Coming at Applicative from "Monad" it does not let the computation depend on the value that is computed. Specifically you cannot pattern match and branch on a returned value, typically all you can do is pass it to another constructor or function.
Thus I see Applicative as sandwiched in between Functor and Monad. Recognizing when you are not branching on the values from a monadic computation is one way to see when to switch to Applicative.
Here is an example taken from the aeson package:
data Coord = Coord { x :: Double, y :: Double }
instance FromJSON Coord where
parseJSON (Object v) =
Coord <$>
v .: "x" <*>
v .: "y"
There are some ADTs like ZipList that can have applicative instances, but not monadic instances. This was a very helpful example for me when understanding the difference between applicatives and monads. Since so many applicatives are also monads, it's easy to not see the difference between the two without a concrete example like ZipList.
I think it might be worthwhile to browse the sources of packages on Hackage, and see first-handedly how applicative functors and the like are used in existing Haskell code.
I described an example of practical use of the applicative functor in a discussion, which I quote below.
Note the code examples are pseudo-code for my hypothetical language which would hide the type classes in a conceptual form of subtyping, so if you see a method call for apply just translate into your type class model, e.g. <*> in Scalaz or Haskell.

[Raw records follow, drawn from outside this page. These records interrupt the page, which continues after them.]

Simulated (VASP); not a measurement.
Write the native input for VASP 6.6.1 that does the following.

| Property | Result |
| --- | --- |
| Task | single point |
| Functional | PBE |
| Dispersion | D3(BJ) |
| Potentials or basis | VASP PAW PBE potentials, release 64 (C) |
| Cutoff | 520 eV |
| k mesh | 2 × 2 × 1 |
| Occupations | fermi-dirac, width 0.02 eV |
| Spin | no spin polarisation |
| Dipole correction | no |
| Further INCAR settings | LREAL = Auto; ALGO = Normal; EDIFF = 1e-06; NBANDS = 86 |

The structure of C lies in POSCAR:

If we mark elements of an array or hashmap with null or none to
indicate their index or key is valid yet valueless, the Applicative
enables without any boilerplate skipping the valueless elements while
applying operations to the elements that have a value. And more
importantly it can automatically handle any Wrapped semantics that
are unknown a priori, i.e. operations on T over
Hashmap[Wrapped[T]] (any over any level of composition, e.g. Hashmap[Wrapped[Wrapped2[T]]] because applicative is composable but monad is not).
I can already picture how it will make my code easier to
understand. I can focus on the semantics, not on all the
cruft to get me there and my semantics will be open under extension of
Wrapped whereas all your example code isn’t.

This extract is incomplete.